Energy builds into everything, and ultimately feeds back into its own production. Oil. Metals going into reactors and ‘renewables’. This is a classic self-reinforcing feedback loop, one that is very hard to escape. And just because this has been happening under the radar up until recently — a trend best described by a hockey-stick curve — it does not mean that it can’t spiral out of control very fast.
Price caps
In the previous post we have seen how our worsening energy woes in Europe will strangle households and businesses alike. It will lead to unemployment, causing reduced demand for products, ending up in further bankruptcies and even more unemployment. Members of the political class delude themselves in thinking that they can stop this cascading failure by capping utility prices, or trying to give financial support to families and businesses, so everyone could continue with business as usual.

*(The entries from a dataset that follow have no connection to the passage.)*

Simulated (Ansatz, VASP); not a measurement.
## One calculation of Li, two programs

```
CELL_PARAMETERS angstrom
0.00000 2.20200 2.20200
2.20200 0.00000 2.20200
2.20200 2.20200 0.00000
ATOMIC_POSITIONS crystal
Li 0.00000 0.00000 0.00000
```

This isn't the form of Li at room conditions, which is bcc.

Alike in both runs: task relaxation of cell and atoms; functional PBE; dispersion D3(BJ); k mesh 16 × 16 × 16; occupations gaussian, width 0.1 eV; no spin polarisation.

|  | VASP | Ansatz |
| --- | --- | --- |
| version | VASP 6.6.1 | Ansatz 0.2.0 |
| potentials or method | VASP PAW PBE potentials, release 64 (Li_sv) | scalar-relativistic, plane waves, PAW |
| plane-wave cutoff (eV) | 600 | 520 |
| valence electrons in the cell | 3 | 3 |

Our elites, lacking any relevant understanding of how the economy really works, keep throwing good money after bad. The problem is not inflation. Not prices. It is the lack of energy supply. The issue with price caps or other financial machinations is that everyone will keep on consuming, until a peak hour comes when there simply will not be enough energy available.
Think of a cold, windless, foggy day (sometimes we have 28 of such in an average winter month here in Central Eastern Europe). In such a case, when demand is simply too high on electricity, and renewables fail to provide support, the grid operator will be forced to shut down entire factories or districts for hours, until demand falls back to a safe level.
On the long run — if blackouts remained the only option — we could be seeing regular planned rolling blackouts to prevent a cascading failure of the grid. The overall effect tough would be the same as letting companies fail because of high prices. Economic activity would fall to zero during blackouts, resulting in the loss of production, loss of sales and consequently a loss of income for companies… leading to bankruptcies.
What is the way out then?
What we in Europe experience at the moment is but a ‘sneak peak’ into the future of less energy and less materials. A fate awaiting most of us, by the way, living a modern lifestyle in an era of slowly decreasing energy availability.
Such a situation — whether self-imposed or due to geology — asks for sobriety. The French government has finally realized that this is not going to be a one-winter affair, still they could not move past virtue signalling. We will definitely need more than rather lackluster slogans like “every gesture counts” and a “10% voluntary cut in energy use over the next years”. We need to plan for the long run — the long descent ahead of us.
With that said, the French proposal is definitely a step in the good direction. Heads in a major European government have finally realized, that it is much easier to save energy than producing it. Taking this idea one step further, knowing that there will be even less energy available next year, one could put together a rather comprehensive plan on how to wean ourselves off of fossil fuels, and with them electricity use as well.
It is all about timing and a phased approach. When you plan your economy around this principle you not only save people from freezing in the dark, but also reduce carbon emissions. Who knows, perhaps you even mitigate the effects of climate change at the same time. But it does not need to happen so abruptly as it is the case with Europe. It does not need to happen through wars or economic sanctions.
It could happen through education: training engineers and architects on using locally available resources, preferring low tech over high tech, sufficiency over efficiency. It is high time to forget the myth of progress, suggesting that things can only get better (and more high tech) in the future. It’s time to be grateful for what we have today and make sober decisions what would like to do with the limited amount of energy we have to spend.
The future, if we get to that without incinerating the planet in a nuclear Armageddon, will be Ecotechnic. People will have to rely on their skills and manual labor much more than today. Automation will all but disappear lacking adequate energy supplies. Prepare to learn how grow and make your own food. Learn what permaculture is. If you are more technically inclined, learn how to repair things, or build simple devices from scraps. The list could go on almost indefinitely.
There is a ton what could be done, and I’m sure it will be done, once we are through the chaos and turmoil the ensuing global economic and political collapse will bring about. Don’t wait for your leadership class to make these changes for you — they will rather hoard whatever resources and high tech remains. For us, normal humans the coming decades and century will be all about how to get back to a lifestyle supported by locally available materials and energy flows captured by plants, instead of placing our hopes in resources long gone, or white unicorns to be built from them.